[After attending the recent Develop Conference in Brighton, England, UK writer Lewis Denby uses his travelogue as a backdrop to consider story vs. gameplay and the issue of what's really important about video games.
Like many game developers, design students and press-folk, I spent a sizable portion of last week being forcibly thrust into Brighton's Metropole Hotel by what I'm sure were some of the most powerful seafront winds known to mankind. It's probably a good job, though, since I had a ticket to the Develop Conference, and that's where it was taking place.
On the first night, at the Icebreaker Drinks that break approximately no ice, I'm approached by a developer. He's spotted my press badge, and asks me what my angle is. I'm stumped. This is a reasonably new gig for me, and I'm probably still wide-eyed enough to think I don't need
I find myself regurgitating something I've used for a while: I look at the experiential side of playing video games. The things development isn't really concerned with. The stuff beyond
the game. Understandably, the conversation moves swiftly on to drinking and beach parties.
The first day of the conference proper. Jammed into the most unreasonably small press office in existence, I type from the floor about thatgamecompany's Jenova Chen's eye-opening presentation of Flower
's development. A glance at my Twitter feed shows an obscene amount of people doing the same thing. The headlines of each story are markedly different. They all have an angle. What's mine?
Evening rolls around, and I find myself enjoying a slightly gloopy Chinese meal with Gamasutra writer Mathew Kumar, everywhere-in-the-world writer Kieron Gillen, and a game design student whom I only remember by his internet tag, Larington. Conversation turns to Larington's ideas for the future. He wants to create the next big thing in large-scale, online shooting. It's an ambitious project, and Kumar asks him for a more concise pitch. "PlanetSide
, but better," he says.
We muse over it and decide it's probably not the strongest vision. But it's an angle. Everyone has an angle, except for poor little me.

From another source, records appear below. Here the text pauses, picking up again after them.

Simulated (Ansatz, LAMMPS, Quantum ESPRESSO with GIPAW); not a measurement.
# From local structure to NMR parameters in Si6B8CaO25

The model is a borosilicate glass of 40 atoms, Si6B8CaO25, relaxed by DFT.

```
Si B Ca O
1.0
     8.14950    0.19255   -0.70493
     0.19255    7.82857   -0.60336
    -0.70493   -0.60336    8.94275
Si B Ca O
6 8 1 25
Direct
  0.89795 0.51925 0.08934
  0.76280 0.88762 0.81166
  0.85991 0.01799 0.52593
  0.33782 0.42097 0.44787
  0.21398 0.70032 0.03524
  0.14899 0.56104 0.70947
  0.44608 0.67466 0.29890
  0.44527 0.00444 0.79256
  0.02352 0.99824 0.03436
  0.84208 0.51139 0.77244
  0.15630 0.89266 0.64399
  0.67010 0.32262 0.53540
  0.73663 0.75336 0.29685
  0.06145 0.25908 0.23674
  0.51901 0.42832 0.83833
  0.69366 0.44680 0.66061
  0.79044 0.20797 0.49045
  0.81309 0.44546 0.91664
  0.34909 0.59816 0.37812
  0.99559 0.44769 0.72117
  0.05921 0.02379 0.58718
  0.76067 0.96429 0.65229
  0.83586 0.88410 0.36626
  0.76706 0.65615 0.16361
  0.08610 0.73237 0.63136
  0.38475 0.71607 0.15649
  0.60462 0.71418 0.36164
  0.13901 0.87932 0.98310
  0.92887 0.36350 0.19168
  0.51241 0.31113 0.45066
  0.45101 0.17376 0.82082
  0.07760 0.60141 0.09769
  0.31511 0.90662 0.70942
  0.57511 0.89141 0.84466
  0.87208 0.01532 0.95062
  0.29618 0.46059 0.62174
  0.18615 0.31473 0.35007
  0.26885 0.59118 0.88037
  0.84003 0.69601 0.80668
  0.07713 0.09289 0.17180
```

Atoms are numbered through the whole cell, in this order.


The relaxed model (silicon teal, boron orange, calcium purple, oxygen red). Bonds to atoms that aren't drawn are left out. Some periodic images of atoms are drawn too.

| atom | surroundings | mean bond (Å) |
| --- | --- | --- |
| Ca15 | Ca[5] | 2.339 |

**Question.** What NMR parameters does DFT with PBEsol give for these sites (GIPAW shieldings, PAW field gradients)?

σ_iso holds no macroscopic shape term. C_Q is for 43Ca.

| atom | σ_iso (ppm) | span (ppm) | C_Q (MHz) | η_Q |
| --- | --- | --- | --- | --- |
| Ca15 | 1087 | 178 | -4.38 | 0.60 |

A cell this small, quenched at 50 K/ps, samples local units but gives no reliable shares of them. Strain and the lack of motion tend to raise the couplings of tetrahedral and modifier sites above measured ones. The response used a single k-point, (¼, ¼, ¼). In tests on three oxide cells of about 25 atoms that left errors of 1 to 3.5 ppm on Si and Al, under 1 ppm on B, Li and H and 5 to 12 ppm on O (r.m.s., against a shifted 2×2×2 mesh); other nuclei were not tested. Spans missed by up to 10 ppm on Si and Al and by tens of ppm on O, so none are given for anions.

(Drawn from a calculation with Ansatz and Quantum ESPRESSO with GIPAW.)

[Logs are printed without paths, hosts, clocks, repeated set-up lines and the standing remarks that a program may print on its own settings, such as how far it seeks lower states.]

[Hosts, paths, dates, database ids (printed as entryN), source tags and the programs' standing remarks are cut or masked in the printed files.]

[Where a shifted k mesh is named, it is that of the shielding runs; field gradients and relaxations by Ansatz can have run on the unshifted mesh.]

Too quickly, the final day of the conference is here. By this point, even walking there and before everyone's badges are on, you can tell who's who. The designers look casually-smart, with their suit jackets flowing over untucked shirts and jeans. Those involved in hard-development notch it up, tucking their tops in and masking their eyes with shades. The students appear eager, on the prowl for industry veterans with whom to vigorously network. The journalists just look hungover.
Predictably, I end up sitting in a lecture entitled 'Video Games as the Eighth Art'. On the podium is Denis Dyack, designer of Eternal Darkness
and, more recently, Too Human
. He's talking about the ways in which video game designers and developers can push their craft as an art form through careful methodology, rather than aspiring to what he considers the all-too-common "rock star lifestyle".
He starts talking about film theory. The term "Eighth Art" is extrapolated from an early film theorist's description of that medium as the seventh art, so it's an obvious comparison to make, even if it's one that's rapidly ageing. Dyack thinks the way forward is to speak the language of film. He also thinks that the way forward 'isn't in gameplay.'
I'm unsure what to think. Firstly, though examining games from a filmic perspective certainly yields interesting results, it seems odd to neglect approaches intrinsic to this
medium. Secondly, the way forward "isn't in gameplay"? What does that even mean?
And then I realize. In amongst all the talk of digital distribution and whether the market's declining and what the industry's next big angles are, the big topic of the conference has essentially boiled down to story versus gameplay. Story's a tangible thing - it is, in essence, what happens
. But this "gameplay" lark that's been bandied around so heavily is far too abstract to be useful.
I think back to other talks I've been to, and, yes, I'm definitely right. It's all been "story this, gameplay that." We're being taken over by an obscene buzz word that's completely undermining what should be convincing, thorough, nuanced arguments.
It needs to stop. So, finally, I have my angle.
Each year, Develop hosts something called the Opinion Jam. It's an informal session at the end of the conference, where all the attendees file into a room, grab a complementary beer, and have the opportunity to deliver a two-minute rant to the masses. I had my angle; I needed a platform. This was it.
I deliver my rant. It bombs. The Opinion Jam is judged by audience vote. I get a few in my favour, but the majority of the room disagrees. Perhaps it's just that people find "gameplay" to be an adequately specific term. Perhaps it's that I nervously and hungoverly ramble for far too long before running out of time and quickly blabbing my point. I suspect it may be the latter, so here's what I was trying
Across the two days of Develop, I met an abundance of people with a lot to say. Many work in highly specific areas of game design and development, the areas we probably don't even consider when we judge the final product. If we do consider them, it's only within the realms of a much broader section of the experience. The section we call "gameplay".
Our unquestioning acceptance of the term leads to a diminished understanding in how games actually work. Dyack was right when he said the most affecting games are often developed with a keen eye for meticulous detail and methodology, and it's this detail to which we need to pay attention.
Doing so will make some big steps into our comprehension of how these streams of code and reams of assets flow from our television screens and computer monitors, and make something happen in our minds that engrosses us, invigorates us, even moves us.
But we can only pay this much attention if we know how to describe what we're talking about. And while ever we're content with scoring the gameplay a seven out of ten, or even saying "the gameplay was brutal" or other such vagueisms, we're only placing obstacles in front of ourselves.
The Opinion Jam ends. IGDA founder Ernest Adams deservedly wins with an excellent speech on the low quality of writing and acting in video games. As we file into the bar to drink away our headaches, a man approaches me. The man I met at the Icebreaker Drinks.
"So you think we need to adopt a new vernacular in order to understand our hobby more?" he asks.
I say yeah. I guess I do.
"There's your angle," he says. "Start the revolution."